Biennial competition
Deadline: 19 January, 2012
The European Prize for Urban Public Space is a biennial competition organized by six European institutions with the aim to recognize and encourage the recovery projects and defense of public space in our cities. The award, created in 2000, celebrates its seventh edition in 2012.
The European Prize for Urban Public Space welcomes the submission of major projects of creating and remodelling public spaces that have been completed in Europe between 2010 and 2011.
Application details:
http://www.publicspace.org/en/prize/rules/2012
Application form:
http://www.publicspace.org/en/prize/prize-register
WHY PUBLIC SPACE?
With ideas of equality, plurality and progress constituting part of its very foundations, the European city is today facing new challenges arising from its exponential growth and increasing social and cultural complexity. Some of society’s main problems are radically expressed in the city’s public spaces. Segregation, rampant construction, homogenisation and privatisation of urban space are some of the phenomena that are putting into jeopardy the ideal of the open, plural and democratic community that has always been so distinctive of the European city.
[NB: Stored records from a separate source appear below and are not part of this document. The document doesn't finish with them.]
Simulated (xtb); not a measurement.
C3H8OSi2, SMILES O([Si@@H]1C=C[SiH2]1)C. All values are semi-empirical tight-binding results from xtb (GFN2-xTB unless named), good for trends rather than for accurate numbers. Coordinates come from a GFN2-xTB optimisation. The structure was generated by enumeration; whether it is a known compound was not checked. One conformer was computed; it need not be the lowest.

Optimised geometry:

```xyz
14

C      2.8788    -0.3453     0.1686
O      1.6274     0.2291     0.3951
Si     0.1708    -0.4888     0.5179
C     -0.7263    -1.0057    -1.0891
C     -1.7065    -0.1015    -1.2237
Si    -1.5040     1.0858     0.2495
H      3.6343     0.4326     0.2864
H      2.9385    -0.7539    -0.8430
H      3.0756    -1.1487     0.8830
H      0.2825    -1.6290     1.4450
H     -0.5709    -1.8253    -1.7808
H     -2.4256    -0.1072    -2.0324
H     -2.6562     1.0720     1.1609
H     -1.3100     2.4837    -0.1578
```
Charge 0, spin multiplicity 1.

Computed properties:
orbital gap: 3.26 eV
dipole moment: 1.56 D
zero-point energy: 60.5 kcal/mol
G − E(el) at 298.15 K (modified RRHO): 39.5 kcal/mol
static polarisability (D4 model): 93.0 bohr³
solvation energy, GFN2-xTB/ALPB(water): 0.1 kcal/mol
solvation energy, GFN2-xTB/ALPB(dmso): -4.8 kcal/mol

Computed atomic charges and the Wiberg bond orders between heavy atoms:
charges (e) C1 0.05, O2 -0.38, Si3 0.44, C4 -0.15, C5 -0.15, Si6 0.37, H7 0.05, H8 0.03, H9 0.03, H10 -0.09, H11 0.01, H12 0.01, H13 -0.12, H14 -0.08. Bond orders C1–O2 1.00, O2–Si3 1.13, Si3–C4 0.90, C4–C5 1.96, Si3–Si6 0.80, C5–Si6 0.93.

The European Prize for Urban Public Space is a biennial competition that aims to recognise and encourage the creation, recovery and improvement of public space in the understanding that the state of public space is a clear indicator of the civic and collective health of our cities.
CALL FOR ENTRIES
The sponsoring institutions of the Seventh European Prize for Urban Public Space are the following:
- Barcelona: Centre de Cultura Contemporània de Barcelona (Centre of Contemporary Culture of Barcelona – CCCB)
- Frankfurt: Deutsches Architekturmuseum (DAM)
- Helsinki: Museum of Finnish Architecture (MFA)
- London: The Architecture Foundation (AF)
- Paris: La Cité de l’Architecture et du Patrimoine
- Rotterdam: Nederlands Architectuurinstituut (NAI)
- Vienna: Architekturzentrum Wien (Az W)
CONDITIONS OF PARTICIPATION
Works that have created, recovered or improved public space within the geographic limits of the Council of Europe in the years 2010 and 2011 may present for the Prize. These entries must be presented by the authors or the institutions that have sponsored the public space project.
Given that some urban public space interventions are of very long duration, any project that has not been completely finalised in the time period of 2010-2011 may still present for the Prize if enough phases of the envisaged end result have been completed to enable evaluation of the eventual repercussions of the intervention as a whole within its urban setting.
Anyone wishing to present for the Prize must complete and submit, within the established time limit, all the documentation stipulated in the Rules.